In the four and a half years I have been covering the trades, one of the most common refrains I’ve heard echoing through every manufacturing facility, warehouse and service van is that good help — or sometimes any help at all — is hard to find.

According to job outlook data for plumbers, pipefitters and steamfitters provided by the U.S. Department of Labor’s Bureau of Labor Statistics, the field will grow 12% between 2014 and 2024, far outpacing most other sectors. BLS estimates nearly 50,000 new jobs will be added to the existing 425,000 during that timeframe. Did I mention that the average annual pay for these jobs is more than $50,000?

Yet, there is still a battle being fought — a battle against the pervasive and baseless mindset that these jobs, these “blue collar” positions, are somehow less honorable than other professions. It’s “horse hockey,” as my 93-year-old grandmother would say. It wasn’t always this way.

Whereas in the past it was honorable to take up your parents’ skilled profession or find someone to take you on as their apprentice, the pendulum has swung so far away from the skilled trades and toward four-plus-year degrees that these good-paying, non-outsourceable skilled positions are seen as options only for those who couldn’t hack it in high school. In the eyes of many, these are still the career options for the bad students, the truants, and those who lack ambition.

My high school guidance counselors in the 90s espoused these views and hailed the many virtues of the four-year degree and the implied success that came with it. I bought into it; most parents did, too. The “shop kids,” as we called the students who chose to spend their time in our high school’s basement learning carpentry, engine repair, and other hands-on skills, were seen as educational pariahs with no real futures. (Interestingly, one of those old classmates now owns his own car repair business; meanwhile, I’m sitting on $30,000 of student debt, which is still much less than many of my peers.)

That is not to say I do not enjoy my profession or regret my education — just that I wish there had been more than one option. And this mindset that four-year degrees are the way to go — that they are somehow the marker for success — is still as prevalent as ever in middle and high schools. It’s disheartening, at least until I look at what is being done to fix it.

In response to the growing skills gap, many of you are taking a proactive approach to recruiting, and you’re starting younger and younger.

I have interviewed many industry contractors and instructors over the past few years, and several have talked about how they are able to attract young adults to the trades. One instructor at a community college said the first thing he did when he was hired was schedule meetings with all the guidance counselors from all the area middle and high schools. I remember him telling me he “would not take no for an answer” and even admitted to making unscheduled in-person visits to the counselors who wouldn’t return his calls.
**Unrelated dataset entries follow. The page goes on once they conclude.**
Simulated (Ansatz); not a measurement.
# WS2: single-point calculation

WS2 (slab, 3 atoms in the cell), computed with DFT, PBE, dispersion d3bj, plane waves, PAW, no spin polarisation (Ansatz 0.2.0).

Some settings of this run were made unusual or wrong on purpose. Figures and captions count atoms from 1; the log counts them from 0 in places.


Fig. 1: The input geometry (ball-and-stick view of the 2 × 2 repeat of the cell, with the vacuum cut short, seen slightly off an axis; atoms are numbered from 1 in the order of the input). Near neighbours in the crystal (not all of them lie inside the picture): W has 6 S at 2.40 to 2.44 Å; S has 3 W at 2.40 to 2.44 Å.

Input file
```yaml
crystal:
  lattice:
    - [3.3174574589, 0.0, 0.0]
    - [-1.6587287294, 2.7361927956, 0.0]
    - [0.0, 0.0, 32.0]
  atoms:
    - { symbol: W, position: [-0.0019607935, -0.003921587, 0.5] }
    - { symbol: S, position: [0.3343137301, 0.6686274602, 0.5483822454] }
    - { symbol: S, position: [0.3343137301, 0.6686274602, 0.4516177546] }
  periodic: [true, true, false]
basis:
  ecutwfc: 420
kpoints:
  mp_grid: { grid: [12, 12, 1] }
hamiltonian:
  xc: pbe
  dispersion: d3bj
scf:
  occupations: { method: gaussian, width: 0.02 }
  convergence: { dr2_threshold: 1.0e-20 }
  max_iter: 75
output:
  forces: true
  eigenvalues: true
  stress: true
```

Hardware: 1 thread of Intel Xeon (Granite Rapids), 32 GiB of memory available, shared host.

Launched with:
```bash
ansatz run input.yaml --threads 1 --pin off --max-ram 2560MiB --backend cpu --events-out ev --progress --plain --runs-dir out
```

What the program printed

Many of these individuals make a point to meet frequently with their local guidance counselors. Some have taken these counselors to visit local contractors so they can see firsthand what a career in the trades truly entails. Some attend career days at their local schools, where they speak directly to students and their parents, who are often shocked to learn that their children could receive an education and begin a successful career so quickly. Some contractors and instructors even partner with schools to orchestrate ride-alongs for students interested in the trades.

Of course, closing the skills gap is certainly proving to be a multifaceted, complicated, and industry-wide effort, but it all starts with you. You’re the ones who have the power to open minds, one by one, and affect true change.

So, whose mind will you change today?